Answering Islam - A Christian-Muslim dialog

Fatimah's Testimony

I still don’t know why I am writing my story. Maybe I want to be heard because in the real world I still can’t tell many people that I have left Islam.

I was born into a Muslim family and remained a devout practicing Muslim for 30 years. But then something happened nine years ago. It wasn’t an explosion, or a revelation. I was living in a Muslim country, surrounded by Muslims, leading a happy Muslim life. I didn’t need to start reading the history of Islam. But I did. And everything changed. It still took me nine years to realize that Islam can never be from God.

My quest for truth began when I first found out about the legality of raids and slavery in Islam. I started re-reading the Quran – this time in Arabic and English to find out what God really allowed and what He banned. I was disappointed. I read it several times. I read ahadith and commentaries and biographies of Muhammad. The more I read, the farther I grew from Islam. It came to a point where I prayed fervently and cried on my prayer mat beseeching Allah to guide me. At that time, I still believed that the Quran was from God.

I prayed and fasted but salah (Muslim prayer) never calmed me and I never enjoyed Ramadan. I know that salah is extremely calming for many Muslims and they really enjoy Ramadan. I say, good for them. But I also know Muslims who think that Islam is not as easy as people claim. It is highly ritualistic with some very frustrating rituals. You fart and your ablution is void. One has to do it all over again. If you fart while praying, you have to repeat the ablution and the prayer. If you have sex you have to shower as soon as possible so that you are ‘clean’ before next prayer. That cleansing shower has its own ritualistic steps. A woman having her period can’t even touch the Quran and in an orthodox culture like most Islamic cultures she can’t let her brothers and father know that she is on her period so even when she is not fasting she will wake up at four in the morning for suhoor (small breakfast before fasting in Ramadan) so that the men in the family don’t find out she is menstruating.

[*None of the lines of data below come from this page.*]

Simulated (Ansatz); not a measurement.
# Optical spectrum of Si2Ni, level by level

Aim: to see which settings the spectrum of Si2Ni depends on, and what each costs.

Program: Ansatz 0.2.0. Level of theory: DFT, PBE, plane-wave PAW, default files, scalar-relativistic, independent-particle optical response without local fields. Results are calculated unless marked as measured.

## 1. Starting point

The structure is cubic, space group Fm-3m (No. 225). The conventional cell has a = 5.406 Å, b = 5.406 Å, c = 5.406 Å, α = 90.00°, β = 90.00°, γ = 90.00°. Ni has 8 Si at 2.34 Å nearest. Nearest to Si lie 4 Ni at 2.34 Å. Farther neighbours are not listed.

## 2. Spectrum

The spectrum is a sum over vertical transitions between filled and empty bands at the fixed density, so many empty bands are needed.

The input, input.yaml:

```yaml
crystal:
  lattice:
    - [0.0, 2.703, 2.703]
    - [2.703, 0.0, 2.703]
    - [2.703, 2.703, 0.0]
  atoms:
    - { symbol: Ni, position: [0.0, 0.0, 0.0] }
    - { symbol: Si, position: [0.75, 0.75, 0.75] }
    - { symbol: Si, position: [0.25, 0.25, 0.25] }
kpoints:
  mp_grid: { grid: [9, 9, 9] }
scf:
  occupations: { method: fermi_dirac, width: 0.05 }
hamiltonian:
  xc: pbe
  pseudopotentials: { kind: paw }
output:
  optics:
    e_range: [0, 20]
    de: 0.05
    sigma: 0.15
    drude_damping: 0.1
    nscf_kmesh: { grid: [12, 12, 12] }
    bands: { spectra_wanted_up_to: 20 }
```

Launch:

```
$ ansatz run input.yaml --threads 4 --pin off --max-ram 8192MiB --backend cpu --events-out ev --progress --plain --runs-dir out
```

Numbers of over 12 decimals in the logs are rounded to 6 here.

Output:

I still continued to pray and fast and give zakat. But the one thing I didn’t want to do was go for Hajj. I have done Umrah and it wasn’t a wonderful experience. I will not deny that it was an elating experience to finally be able to see and touch the Kaaba because that is every Muslim’s dream, but I found most of the Umrah rituals aimless and odd. Even as a young adult I couldn’t understand why we had to go around a building seven times or push and shove others to kiss a stone that carried everyone’s germs.

Hajj always frightened me. A distant relative was burnt in the 1997 Hajj fire. Two years later he died from complications. In 2003 a friend died in the Hajj stampede. Accidents can and do happen anywhere and everywhere but when you set out to worship God, you go with the expectation that your experience or at least your worship will be blessed, not that you will be either roasted or crushed to death. Over the years one thought disturbed me time and again: why would God kill His worshippers so mercilessly if what they were doing was right? Since the early 1970s until today (2009) there have been seven stampedes (isn’t that an ominous number?), three instances of violence, two instances of fire, and once a hotel collapsed that was housing pilgrims. I thought, aren’t these signs; signs that something is not quite right about Hajj?

When Hindus were crushed to death during their pilgrimage stampede, Muslims were quick to point that it was a curse from God for worshipping idols but when Muslims die almost every other year in Hajj stampedes while stoning the pagan-looking towers they are called martyrs. I still don’t understand that.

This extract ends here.